Saturday, February 19, 2011

[Global Dollar Liquidity: +11.9%; Endogenous Liquidity Index: +24.9%; bullish]

Ben Bernanke on Global Imbalances (*). Overall, Mr. Bernanke aims to downplay the argument according to which QE is exacerbating competitiveness problems caused by hot money flows — particularly in emerging economies. Here's my takeaway:

. The cost of capital & property rights. Note the link: "... capital flows from emerging markets to advanced economies will tend to be directed to the safest and most liquid assets, of which, these researchers argue, there is a relative shortage in emerging markets."

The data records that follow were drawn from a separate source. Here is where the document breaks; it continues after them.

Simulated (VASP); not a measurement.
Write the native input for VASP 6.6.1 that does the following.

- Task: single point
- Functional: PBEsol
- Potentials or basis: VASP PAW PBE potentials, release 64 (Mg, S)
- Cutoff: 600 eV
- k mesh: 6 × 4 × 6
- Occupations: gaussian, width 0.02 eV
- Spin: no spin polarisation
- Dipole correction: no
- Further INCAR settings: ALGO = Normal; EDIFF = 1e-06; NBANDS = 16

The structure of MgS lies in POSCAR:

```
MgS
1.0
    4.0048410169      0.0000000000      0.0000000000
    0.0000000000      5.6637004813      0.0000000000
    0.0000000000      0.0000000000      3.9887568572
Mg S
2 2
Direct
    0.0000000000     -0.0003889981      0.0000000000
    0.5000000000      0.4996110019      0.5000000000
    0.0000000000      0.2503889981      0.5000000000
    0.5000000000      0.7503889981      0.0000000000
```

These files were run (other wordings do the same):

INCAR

. Global flows & changes in behavior. This is what Jacques Rueff had predicted all along: "The preference by so many investors for perceived safety created strong incentives for U.S. financial engineers to develop investment products that 'transformed' risky loans into highly rated securities. Remarkably, even though a large share of new U.S. mortgages during the housing boom were of weak credit quality, financial engineering resulted in the overwhelming share of private-label mortgage-related securities being rated AAA."

. The US's responsibility. "These findings are not to be read as assigning responsibility for the breakdown in U.S. financial intermediation to factors outside the United States. Instead, in analogy to the Asian crisis, the primary cause of the breakdown was the poor performance of the financial system and financial regulation in the country receiving the capital inflows, not the inflows themselves". Note the reference to "risk-management deficiencies among financial institutions". No checks and balances, baby!

. Argentina & Brazil. Although not explicitely named by Mr. Bernanke, these two countries provide a vivid illustration of the problems caused by sudden capital inflows: "The maintenance of undervalued currencies by some countries [read: Argentina] has contributed to a pattern of global spending that is unbalanced and unsustainable, as those countries that have allowed their exchange rates to be determined primarily by market forces [read: Brazil] have seen their competitiveness erode relative to countries that have intervened more aggressively in foreign exchange markets.

(*) Ben S. Bernanke: "Global Imbalances: Links to Economic and Financial Stability", At the Banque de France Financial Stability Review Launch Event, Paris, France, February 18, 2011.